NEWSROOM

Mother finds a ‘blessing’ after the storm


Written by Dennis Amata, Information & Communications Manager, CARE Philippines

Maria Samillano’s simple life with her husband and three children was turned upside down when super typhoon Haiyan smashed its way to her coastal village in Laua-an, Antique, Philippines. Haiyan completely destroyed her small house made of bamboo and disrupted the family's ability to earn an income.

But two years after the tragic experience, Maria now proudly describes how she was able to slowly get back on her feet.

Maria was a recipient of CARE’s cash transfer program to help people restore their sources of income. Armed with determination to earn more for her family, Maria prepared a proposal and underwent a panel interview to qualify for CARE’s Women Enterprise Fund program, where women entrepreneurs get additional financial support to boost their respective income-generating activities.

“Six months after I received the grant, I can say that a lot of things have improved in my life. I am now earning enough to support my family’s basic needs,” shared Maria who is fondly called ‘Mayang’ by her neighbours.

Maria sells peanuts, corns and vegetables in two markets the entire week. She normally wakes up at 4 a.m. to prepare food for her children and do household chores before going to the market to sell.

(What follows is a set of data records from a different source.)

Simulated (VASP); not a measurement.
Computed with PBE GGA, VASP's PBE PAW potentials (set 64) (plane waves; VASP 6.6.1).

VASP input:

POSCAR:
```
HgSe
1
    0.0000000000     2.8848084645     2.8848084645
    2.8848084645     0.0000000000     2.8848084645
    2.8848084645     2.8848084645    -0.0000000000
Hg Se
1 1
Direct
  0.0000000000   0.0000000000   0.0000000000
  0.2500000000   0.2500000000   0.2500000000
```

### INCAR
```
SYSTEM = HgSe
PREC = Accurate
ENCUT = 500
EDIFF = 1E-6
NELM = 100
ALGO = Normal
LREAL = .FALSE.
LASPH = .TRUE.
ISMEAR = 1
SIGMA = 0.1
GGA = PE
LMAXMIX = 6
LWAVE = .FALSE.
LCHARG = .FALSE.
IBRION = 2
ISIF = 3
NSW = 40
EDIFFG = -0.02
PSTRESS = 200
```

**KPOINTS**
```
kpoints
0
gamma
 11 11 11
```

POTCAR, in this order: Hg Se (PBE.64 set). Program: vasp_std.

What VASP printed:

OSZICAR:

“During the early months of restarting this business, I was selling five kilos of peanuts a week. Now, I am able to sell 10 kilos of peanuts a week,” Maria proudly shared.

Because of the improvement in her sales, Maria was able to buy a refrigerator that she also uses for her ice candy business. The construction of her stock house where she stores the goods she sells in the market was also completed.

“The stock house helps to protect my goods from rats, cats and other pests, and from flooding.”

Maria said she can now pay for her youngest daughter’s education. Her daughter dreams of becoming a pilot someday.

“When my daughter told me that she wanted to be a pilot, I was hesitant if I could afford it because my husband also doesn’t have a permanent job. But now that I’m beginning to earn more, I am planning to save for her future studies,” said Maria.

“I wasn’t able to finish my studies because my famliy couldn't afford it. I only studied until Grade 4. I don’t want that to happen to my children, so I am always encouraging them to concentrate on their studies while I strive hard to prepare for their school expenses.”

Maria actively takes part in CARE’s training sessions on business planning, productivity and marketing.

“I learned so much from CARE. I was taught how to compute my business earnings in and out so I could determine my actual profit. I also learned how to better negotiate with my suppliers and customers,” said Maria.

A lot of things have already changed in Maria’s life. Because she earns more money now, she can buy things that she used to dream about.

“If CARE didn’t come to our village, we might still be struggling to restore our businesses and send our children to school,” remarks Maria. “I have learned to use my full potential now. Yes, I was unable to finish my studies, but that doesn’t mean that I couldn’t work and earn for my family. I am slowly achieving my dreams for my family. And I wouldn’t stop striving hard until I see them get their college diploma.”